In choosing this next president, the Iranian regime wants to leave nothing to chance.
That was made especially clear when a field of nearly 700 candidates was narrowed down to a final list of eight largely conservative and therefore "safe" candidates.
Of the two somewhat reformist contenders who made the final cut, one has already dropped out.
Meanwhile, leading up to the vote, some local journalists have been, preemptively, put in prison. Certain news websites have been blocked. The internet has been slowed down to a crawl, and substantial restrictions have been placed on the relatively few foreign journalists who have been allowed into the country.
Further, we're told that Culture Minister Mohammad Hosseini had asked that foreign reporters applying to enter the country be vetted carefully so that "contrary to what happened during the last election, Zionist spies are prevented from coming to Iran."
All this, in fact, has everything to do with what happened during the last election in 2009.
Back then, opposition candidates strayed from the usual election narrative and loudly called for change.
We were there in 2009 to witness that vote. We watched as these self-described reformists electrified the campaign by articulating at least some of the desires on the minds of a great many Iranians.
They promised a "great change," as Zahra Rahnavard told us in an interview in Tehran during that campaign.
Rahnavard is the wife of Mir Hossein Mousavi, who was the more popular of the reformist candidates, and is a professor and sculptor who was visible throughout her husband's campaign, in a first for women in Iranian politics.
She used the word "we" when she spoke about her husband's plans for Iran then. "We would work on the economy, unemployment across the country — and freedom of speech," she said.
Instead, she and her husband have been under house arrest since later that year.

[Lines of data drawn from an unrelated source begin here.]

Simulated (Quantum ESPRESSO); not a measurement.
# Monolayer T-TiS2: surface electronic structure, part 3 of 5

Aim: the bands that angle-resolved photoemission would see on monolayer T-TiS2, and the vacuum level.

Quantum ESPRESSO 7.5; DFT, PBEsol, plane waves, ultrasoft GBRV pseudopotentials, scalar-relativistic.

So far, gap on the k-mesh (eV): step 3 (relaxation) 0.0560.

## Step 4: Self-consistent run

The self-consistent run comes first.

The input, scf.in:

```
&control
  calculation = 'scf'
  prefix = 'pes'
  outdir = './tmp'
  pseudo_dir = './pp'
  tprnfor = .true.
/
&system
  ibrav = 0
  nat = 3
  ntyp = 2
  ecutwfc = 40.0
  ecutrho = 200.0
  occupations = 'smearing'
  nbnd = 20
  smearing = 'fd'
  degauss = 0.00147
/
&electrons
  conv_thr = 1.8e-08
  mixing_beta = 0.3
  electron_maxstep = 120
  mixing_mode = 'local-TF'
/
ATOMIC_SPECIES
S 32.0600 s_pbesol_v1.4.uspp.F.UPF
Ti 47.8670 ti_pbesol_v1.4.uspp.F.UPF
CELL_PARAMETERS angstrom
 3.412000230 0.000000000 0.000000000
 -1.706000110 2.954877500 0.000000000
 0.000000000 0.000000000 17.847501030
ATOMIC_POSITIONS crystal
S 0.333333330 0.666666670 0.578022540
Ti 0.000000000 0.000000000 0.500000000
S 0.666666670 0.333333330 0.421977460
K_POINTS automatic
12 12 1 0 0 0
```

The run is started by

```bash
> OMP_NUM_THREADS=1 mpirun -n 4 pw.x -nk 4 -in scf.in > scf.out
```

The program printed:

What happened last time was spontaneous, and therefore dangerous. But it was far from being the work of foreign meddlers, as the culture minister would have it, a favourite explanation of authoritarian regimes unhappy about a restive citizenry.
The upswell of interest in the vote came from the country's young people, who form the majority of the population and whose imaginations were captured by the campaign.
When the voting was over, and President Mahmoud Ahmadinejad declared the winner (the opposition disputed the results, saying they had been cheated), those youth turned to the streets.
The protests had an energy that had not been seen in many years in Iran and they lasted for weeks, despite a sustained effort right from the start to bludgeon the protestors into silence.
In a model that would be copied elsewhere in the region during the Arab uprisings of 2011, the protesters had to use their cellphones, Twitter and Facebook to cover the events for the world to see. The foreign journalists, by that point, were gone.
Eventually, the protesters, too, were gone from the streets — cowed, rounded up, imprisoned, threatened, exiled, or killed.
This time, the regime wants to keep it that way. No surprises.
As Canada's Department of Foreign Affairs often reminds us, it is "the sole prerogative of each country or region to determine who is allowed to enter."
But by restricting foreign media access — on top of maintaining strict rules that prevent local journalists from reporting freely, prohibiting independent election observers and blocking the internet to hamper citizen reporting — the regime is denying its own citizens, and the rest of the world, the chance to decide for themselves whether this election and its results are as credible as the regime would like them to be.
"As news agencies in Iran cannot tackle sensitive subjects and are obliged to employ a number of so-called 'journalists' who are in fact intelligence officers, foreign media coverage of the persecution of Iranian journalists and civil society is a matter of great importance," says a recent report by Reporters Without Borders.
The group also offers advice to journalists who are entering Iran on how to safely navigate a country considered by the organization as an "Enemy of the Internet."
We weren't entirely free to do as we pleased when we covered the last election in Iran. We didn't have a choice on where to stay, and we had to be accompanied by a minder wherever we went. We knew our emails and phone calls were being monitored.
But we spoke to voters at the polls, to many figures of the opposition, to Shirin Ebadi, the Nobel Prize-winning human rights advocate, as well as to figures on the government side.
We attended the rallies, on both sides, and later witnessed the protests even as the motorcycle riding Basij chased down young men and women in the streets. And we were able to report all of what we saw.
For weeks afterwards, though, we had to rely on citizen reports and video to try to tell the story of what was happening in Iran from abroad.
Could these people do that again this time given all the restrictions? Far from certain.
Some are convinced, given that the simmering anger and passion remains, that the answer is yes.
I recently met Sina Motalebi, believed to be the first Iranian blogger to have been arrested in Iran. He was thrown into solitary confinement for three weeks for having an opinion, and now works for the BBC's Persia unit in London.
"When you have something to say, when other means of communications is closed to you," he says, "you will find a way to express yourself, even if all the doors are closed."